The first people came to these regions already 8,400 years ago, when the land was just emerging from the Ice Age sea and inventive hunter-gatherers built their homes in sheltered sea bays. The mire formation started as soon as the mire vegetation took over the moist depressions before the topsoil dried out.
The Stone Age hunter-gatherers advanced to the northwest, following the productive coastal zone of the sea. The archaeological discovery material is almost completely silent for thousands of years.
In this realm of nature, an exceptionally representative and diverse mire nature developed in the watershed regions of the current Geopark area: first, nutrient-rich aapa mires and lush fens, then barren pine bogs and raised bogs. Here and there even more than half of the land area turned into a mire.
Mire nature’s celebrations continued for another thousand years after the hunters came to their trap paths on the banks of streams in distant forests and on the outskirts of large mires. Here in Hämeenmetsä forest, the medieval hunting culture reached perhaps its highest bloom. Few permanent traces remained of the activities of the hunting peasants. The hunting period can be seen today mainly in the nomenclature.


As the hunting period faded, starting from the 16th century, farmers began to send their sons and farm workers as settlers to the former hunting areas to slash and burn. Slash and burn, which wasted forests, began to decrease in the 17th century, when bog farming was learned.

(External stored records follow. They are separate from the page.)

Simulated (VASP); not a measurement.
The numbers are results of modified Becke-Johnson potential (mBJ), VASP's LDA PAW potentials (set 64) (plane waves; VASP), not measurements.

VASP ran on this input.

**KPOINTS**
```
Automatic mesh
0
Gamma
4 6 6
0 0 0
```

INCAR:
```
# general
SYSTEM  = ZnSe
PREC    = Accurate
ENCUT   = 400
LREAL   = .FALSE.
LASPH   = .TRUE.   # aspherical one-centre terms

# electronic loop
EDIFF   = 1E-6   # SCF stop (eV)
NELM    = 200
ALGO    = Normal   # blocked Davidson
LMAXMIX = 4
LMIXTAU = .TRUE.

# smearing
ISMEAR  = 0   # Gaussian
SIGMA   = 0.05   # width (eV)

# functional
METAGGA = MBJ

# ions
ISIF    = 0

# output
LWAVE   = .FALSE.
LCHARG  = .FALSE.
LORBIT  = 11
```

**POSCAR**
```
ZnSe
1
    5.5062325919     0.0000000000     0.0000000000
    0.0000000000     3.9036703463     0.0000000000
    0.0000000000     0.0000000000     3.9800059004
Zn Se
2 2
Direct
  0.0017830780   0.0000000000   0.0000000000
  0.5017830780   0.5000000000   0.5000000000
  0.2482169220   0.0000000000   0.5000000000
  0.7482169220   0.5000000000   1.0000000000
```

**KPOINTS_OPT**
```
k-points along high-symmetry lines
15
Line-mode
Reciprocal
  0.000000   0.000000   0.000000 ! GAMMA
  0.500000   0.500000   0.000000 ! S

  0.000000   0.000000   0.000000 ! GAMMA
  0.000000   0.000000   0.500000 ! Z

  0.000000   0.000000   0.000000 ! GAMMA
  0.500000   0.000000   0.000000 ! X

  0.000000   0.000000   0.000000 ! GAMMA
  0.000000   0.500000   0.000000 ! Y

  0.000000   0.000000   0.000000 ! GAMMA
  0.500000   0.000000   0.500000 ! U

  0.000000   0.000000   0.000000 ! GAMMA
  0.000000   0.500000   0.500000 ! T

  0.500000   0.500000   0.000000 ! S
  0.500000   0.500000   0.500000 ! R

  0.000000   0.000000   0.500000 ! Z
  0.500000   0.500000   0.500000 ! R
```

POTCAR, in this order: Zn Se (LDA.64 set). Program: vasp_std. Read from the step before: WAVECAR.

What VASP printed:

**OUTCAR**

The clearing was mainly directed to the nutrient and sedge-rich parts of the bogs and aapa mires. The sedge bogs of the low riverbanks had developed to be especially fertile. They were initially used as natural meadows, like hay lakes and aapa mires, as a modest winter fodder for livestock. Field clearing began to change the distribution of bog types in a harsher direction.
Even bogs were learned to be cultivated by burn-beating. The mire was drained by hand, because it could not support a horse. The swidden that had dried on the surface was burned in early summer. Soft, light smoke covered the tract. In late summer, the fire soil was harrowed and rye was sown. The last decades of the 19th century were, especially after the famine years of the late 1860s, unprecedented toil of the settlers.
Then the growth of the forest industry revolutionized forestry methods. Especially since the 1950s, bogs were only seen as wastelands waiting for better use, to be made to grow a forest. After field clearing, more than three quarters of the remaining mire area was drained. The thoroughness of the work can be seen in the basic maps of the area, where forests and mires are covered by a jungle of straight ditches. Now almost half of the forest growth comes from drained peatlands.
Peat extraction with a shovel as litter and fuel is more than a hundred-year-old tradition, but industrial peat extraction supplemented the impoverishment of the bog ecosystem caused by forest drainage, especially starting in the 1970s. In the last phase, many bogs still in their natural state in the center were reserved for peat extraction. Before the decline of peat extraction in the 2020s, humans and machines had time to become the biggest geological force on our planet. Now, new uses are being planned for the former extensive peat fields, from wetlands to solar power plants.

Eyes begin to open
And what remained unconquered? There are only small patches of lush fens and forest bogs, and aapa mire mostly on the edges of protected mire areas. Processing of forests and bogs has resulted in loss of nature, muddied waterways and increased carbon dioxide emissions.
The pioneers of mire conservation have persistently taught us to feel the extraordinary diversity of mires and to open our eyes to see their beauty. Finally, the mires have gained more and more defenders. The establishment of nature reserves and the mire conservation programme (1980) with its additions is to be thanked for the fact that even some representative mire ensembles were preserved in Finland. In the Lauhanvuori-Hämeenkangas Geopark area, these unique large mires, such as Kauhaneva, are the most valuable part of the area.
Mire has had a long journey from discrimination to admiration. The mire is an essential part of the Finnish wilderness, which we look for in our free time. For those who move in nature, the mire is a place of peace and an open space full of sensory pleasure of colors, tastes, smells and bright sounds that can be heard against the silence. When in the midst of all the pursuit of profit, we have managed to save such mires, let us be happy about them!